An End to Being “Green”
June 3, 2008 by stergeron

Editor’s Note: This post was submitted by James Kennedy of Culinist.com. If you have something you think Ploomy readers should know, you can submit your articles here.
An End to Being “Green”
Driving a Prius isn’t eco-friendly, organic beauty products don’t reverse climate change, putting an organic tomato in your shopping cart provides you with a tomato, nothing more. Our individual environmental footprint is completely negligible on a global scale. You are helpless. Stop trying to save the environment. You can’t. Want to know why? Because we live on a big planet that has existed for billions of years that rotates around a burning star. And it doesn’t really care what you do. Yes, you are responsible for fucking it up. Join the club–it’s not that exclusive; as of date, we’re looking at about 6.8 billion members.

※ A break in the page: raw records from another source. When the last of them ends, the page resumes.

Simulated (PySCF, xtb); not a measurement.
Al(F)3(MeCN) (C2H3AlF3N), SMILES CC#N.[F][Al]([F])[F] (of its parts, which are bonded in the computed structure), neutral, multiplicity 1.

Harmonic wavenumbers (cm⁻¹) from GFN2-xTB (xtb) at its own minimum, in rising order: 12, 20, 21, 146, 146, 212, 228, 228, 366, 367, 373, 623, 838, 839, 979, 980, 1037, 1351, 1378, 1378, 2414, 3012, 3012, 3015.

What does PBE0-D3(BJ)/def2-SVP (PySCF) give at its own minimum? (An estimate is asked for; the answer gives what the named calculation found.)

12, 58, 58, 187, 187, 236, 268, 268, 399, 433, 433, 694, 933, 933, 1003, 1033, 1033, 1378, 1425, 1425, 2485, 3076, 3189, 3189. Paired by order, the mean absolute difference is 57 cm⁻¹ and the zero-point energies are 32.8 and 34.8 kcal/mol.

In the 70s, environmentalism to the masses was something like “don’t litter”. I don’t throw things on the ground because it’s ugly and kind of white-trashy, not because it’s “green”. Now, we have many more pointless ways that we can individually “green” our lives. Let’s buy some bamboo silverware and I’m going to make sure I buy the Dasani “eco shaped” water bottle. That should help prevent a mass extinction.
Shell Oil recently had an ad (eventually pulled) that had smoke stacks emitting flowers. Marketing nonsense, non-reality, non-helpful, non-worth-paying attention to. You aren’t doing anything to improve anything by buying “green.” We are still consumers at the mercy of the marketing that has put us in the position to feel guilt in the first place.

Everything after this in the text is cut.